Joe Graham (RIP)
30th January 1944 - 9th December 2022
Greatly missed by his loving wife Ann, his children and his grandchildren.
Dear readers,
As many of you may already know, our much-loved founder, father and grandfather Joe Graham passed away on 9th December 2022, at the age of 77.
This page has been created to serve as a permanent memorial to Joe... May he rest in peace...
Above: Joe pictured with his loving wife of 55 years, Ann.
Above: Joe and Ann with their children, Deborah, Joseph and Sean.
Above: Joe pictured with his sons and grandsons.
Above: Joe pictured with his youngest grandchild, Brian, on the day of his First Holy Communion.
Above: Joe with his grandsons, Joseph and Sean.
The Funeral of Joe Graham
The photos below were taken by Joe's close friend, photographer Bobbie Hanvey.

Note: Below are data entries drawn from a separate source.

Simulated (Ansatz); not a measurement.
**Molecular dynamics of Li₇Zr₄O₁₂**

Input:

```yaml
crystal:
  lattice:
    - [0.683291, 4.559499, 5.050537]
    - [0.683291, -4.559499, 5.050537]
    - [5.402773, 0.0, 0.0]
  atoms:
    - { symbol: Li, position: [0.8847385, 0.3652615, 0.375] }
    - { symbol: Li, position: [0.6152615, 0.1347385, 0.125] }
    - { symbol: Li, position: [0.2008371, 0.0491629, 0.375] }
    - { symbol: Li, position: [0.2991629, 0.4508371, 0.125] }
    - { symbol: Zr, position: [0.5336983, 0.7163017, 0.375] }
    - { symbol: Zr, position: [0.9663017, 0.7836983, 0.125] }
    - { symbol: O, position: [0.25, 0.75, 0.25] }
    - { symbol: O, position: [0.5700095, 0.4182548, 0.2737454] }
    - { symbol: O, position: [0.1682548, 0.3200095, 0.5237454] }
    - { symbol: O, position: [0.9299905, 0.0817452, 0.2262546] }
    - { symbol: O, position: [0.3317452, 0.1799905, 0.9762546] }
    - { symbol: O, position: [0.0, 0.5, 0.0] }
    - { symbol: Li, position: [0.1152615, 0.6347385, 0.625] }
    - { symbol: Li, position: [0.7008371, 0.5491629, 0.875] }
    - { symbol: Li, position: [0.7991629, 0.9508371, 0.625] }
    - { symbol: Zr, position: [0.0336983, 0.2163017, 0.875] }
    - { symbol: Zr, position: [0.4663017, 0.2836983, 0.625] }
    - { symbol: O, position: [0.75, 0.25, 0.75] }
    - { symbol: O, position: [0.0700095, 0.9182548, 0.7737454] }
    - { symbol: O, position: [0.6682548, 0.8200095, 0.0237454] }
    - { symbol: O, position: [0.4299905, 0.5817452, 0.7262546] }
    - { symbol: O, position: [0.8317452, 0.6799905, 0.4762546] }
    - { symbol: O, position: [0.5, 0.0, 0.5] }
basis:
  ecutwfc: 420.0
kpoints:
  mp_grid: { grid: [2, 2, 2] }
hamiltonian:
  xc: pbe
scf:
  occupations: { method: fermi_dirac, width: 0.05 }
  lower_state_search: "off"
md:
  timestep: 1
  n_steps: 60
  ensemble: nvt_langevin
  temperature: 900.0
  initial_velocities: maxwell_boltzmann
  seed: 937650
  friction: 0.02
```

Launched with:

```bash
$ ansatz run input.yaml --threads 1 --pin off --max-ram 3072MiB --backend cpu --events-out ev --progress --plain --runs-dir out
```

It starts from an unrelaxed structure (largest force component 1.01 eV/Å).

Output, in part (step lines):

Our father, Joe Graham's remains leaving our family home.
Tributes
Joe Graham: A Tribute
By Gary Donnelly
When I left my home on the Glen Road in West Belfast in the mid-1990s to go to university, I was, to borrow a phrase from Simon and Garfunkel, ‘no more than a boy’. Very aptly I chose to study History. Less predictably, I was bound for Cambridge University on that dark, late September morning. When my dad stuck the Skoda into first gear and, right on schedule, we began our long haul from one world to another, I left much behind. Not least a brokenhearted mum and sisters, though little did I realise it at the time. But one thing I carried with me was an ingrained understanding of where I had come from. And my knowledge of Belfast’s complex history and folklore was in no small measure due to Joe Graham.
Joe’s Rushlight magazine has become as much a part of modern Belfast’s folklore as the stories and history he so passionately brought to life on its pages. It was often to be found on our kitchen ‘top’, near where our grandfather’s gloves and pipe rested. We were so lucky that Granda Jimmy Webb lived with us. And, like Joe, whom he read and followed with great interest, Granda was an historian, author and regular contributor to the Andersonstown (Andytown) News who passed his passion for Irish history and culture to his whole family. When I started to write, I balanced my laptop on the shoulders of such giants, great thinkers and workers both. And it was in Joe’s Belfast Born, Bred And Buttered that I found a magical spark of inspiration.
On page twenty one I read that “There were many strange ‘disappearances’ of people thought to have been informers… taken by “The Moiley”... as though Moiley was some kind of phantom who took people away…”
Even now as I return to these words I relive that same tingle of excitement, and recall the epiphany which they delivered. It’s what fiction writers live for, that ‘What if?’ moment which opens a new door and allows a story to be told or retold. What if someone, while engaged in dark deeds during the Troubles, inadvertently summoned this phantom, The Moiley? What if it latched itself to that person, becoming the embodiment of the past they cannot shake?
What if…? From such small acorns.
I changed the name to The Moley, only because it sounded creepier. But as Joe brilliantly said, “... a wink is as good as a nod to a blind donkey.” My first novel, Blood Will Be Born, grew from this story. When it was published in 2017, I had permission from Joe to include his quote about The Moiley at the beginning. It was a small detail, but it made a world of difference and I cannot think of another popularly available history in which I could have found this obscure, local reference. It was classic Joe Graham. And without his work, such snippets from oral history would have been lost.
I returned to Joe’s research when working on my second novel, Killing In Your Name. It involves a shady cabal of establishment figures and former paramilitaries. On reading Joe’s chilling account of the sectarian murders undertaken by a rogue band of RIC officers in Belfast in the early 1920s, I knew I had my character’s names. Those who read my book will find, amongst the villains, are Nixon, Golding, Glover, Gordon and Sterrit. The same names of the gang who terrorised Catholic Belfast a century ago.
We lost our Granda back in 2001, and because of this I valued my contact with Joe all the more. As I mentioned to his grandson, also Joe, I only regret not having met him in person and heard his stories first hand. When I saw his birthday reminder on my phone in January, it brought to mind the saying that when a wise man dies a library burns. But in Joe’s case, I don’t think we have to lament this. His work on Rushlight ensured his knowledge of Belfast’s history and traditions were documented and preserved, and this will live on. Colm Tóibín was recently appointed Irish fiction laureate and said that Irish writers are ready to write stories that have not yet been told or else need a new version. Those of us who dip the quill into the history of Belfast, would be best advised to have a read of Joe Graham when looking for inspiration.
Gary Donnelly is a writer and teacher from Belfast who lives in London. He is the author of the DI Sheen series, published by Allison and Busby.